Lucknow: As temperatures hit nearly 35-degrees Celsius on Friday, India and Morocco’s final training day gave them a taste of what was to come for their Davis Cup tie this weekend in Lucknow.
The hot and humid conditions of Lucknow have been so brutal on the players that it has prompted organisers to delay the start of the matches by two hours in order to ease the physical strain on the players. The rubbers will begin at 2pm and 1pm on Saturday and Sunday respectively, hoping to play into the evening, even under the floodlights if needed, as temperatures settle.
While hot home conditions have always played into the hands of India in past Davis Cup ties, perhaps going back decades, with most of the present-day players training and competing abroad, it is likely to be just as taxing on them, a fact the opposition are well aware of.

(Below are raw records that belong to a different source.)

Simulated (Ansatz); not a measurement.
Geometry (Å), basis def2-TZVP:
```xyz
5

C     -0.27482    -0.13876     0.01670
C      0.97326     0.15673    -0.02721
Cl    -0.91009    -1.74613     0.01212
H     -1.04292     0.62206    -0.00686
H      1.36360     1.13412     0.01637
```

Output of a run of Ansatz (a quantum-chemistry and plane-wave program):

On the sidelines of the draw ceremony held at the chief minister’s residence here, Morocco’s non-playing captain Mehdi Tahiri was unwilling to use the sweltering heat as an excuse, especially after being in India for a nearly 10-day-long period to acclimatise to the conditions. This, despite the injury-induced absence of their No. 1 ranked singles player, Elliot Benchetrit, who will only play the doubles on Sunday.
“It will be difficult because of the humid conditions. But we came here two weeks ago. We should be fine. Rankings-wise, India is better. They have a very good doubles team but most of the players train outside the country and the humidity will be a factor for them too. We will use our chances to make it interesting,” he said.
Both of India’s top players have been playing abroad as recently as a few days ago. Rohan Bopanna, playing his last Davis Cup tie after representing India across 20 years in the team competition, played the US Open men’s doubles final last Friday, while their top-ranked singles player, Sumit Nagal, was playing the final of the Tulln Challenger on Sunday.
Short bursts, breaks
If their hitting sessions on Friday were anything to go by, the Indian contingent looked cognisant of the conditions. Training took place in shorter bursts, breaks were more frequent, and the ability to deal with exhaustion seemed to be on everybody’s minds. The players have been under a hydration and recovery program under the watchful eyes of the physios, according to coach Zeeshan Ali. If the weather continues to be scorching, hydration and nutrition, as well as conservation of energy, might be key in outlasting their opponents.
“Today was not as much of a problem but yesterday (Thursday) it was brutal,” Bopanna told the media. “I can’t remember a single Davis Cup tie, even five-set matches in places like Chennai, struggling so much with the heat and sweating this much that I am constantly grabbing a towel or changing my shirt.”
Keeping the heat in mind to formulate strategy may also be tricky, given the unpredictability of the weather. The past few days have seen intermittent periods of rain, which could delay matches, but also in its aftermath, increase humidity. “Every single day we have been here the weather has been different, so we will wait and see for tomorrow before making any strategies,” coach Ali said.
“I think in conditions like these, it’s more of a mental challenge than a physical one,” Nagal said. “You need to be able to push yourself to be at your best even when it’s exhausting.”
Even if the temperatures negate some of the home advantages, this a tie India enter as overwhelming favourites, with a home crowd behind them and vastly higher-ranked players. Having already been relegated to the World Group 2, India could do with a statement win if they aspire to at least get back to Group 1, the second tier of the team competition. Perhaps more importantly, it would save them from having to answer for another disappointing defeat.
On Saturday, Sasikumar Mukund will open the tie with a singles rubber against 20-year-old World No. 557 Yassine Dlimi, before Nagal takes on Adam Moundir, a player he is ranked 355 places higher than in the world rankings.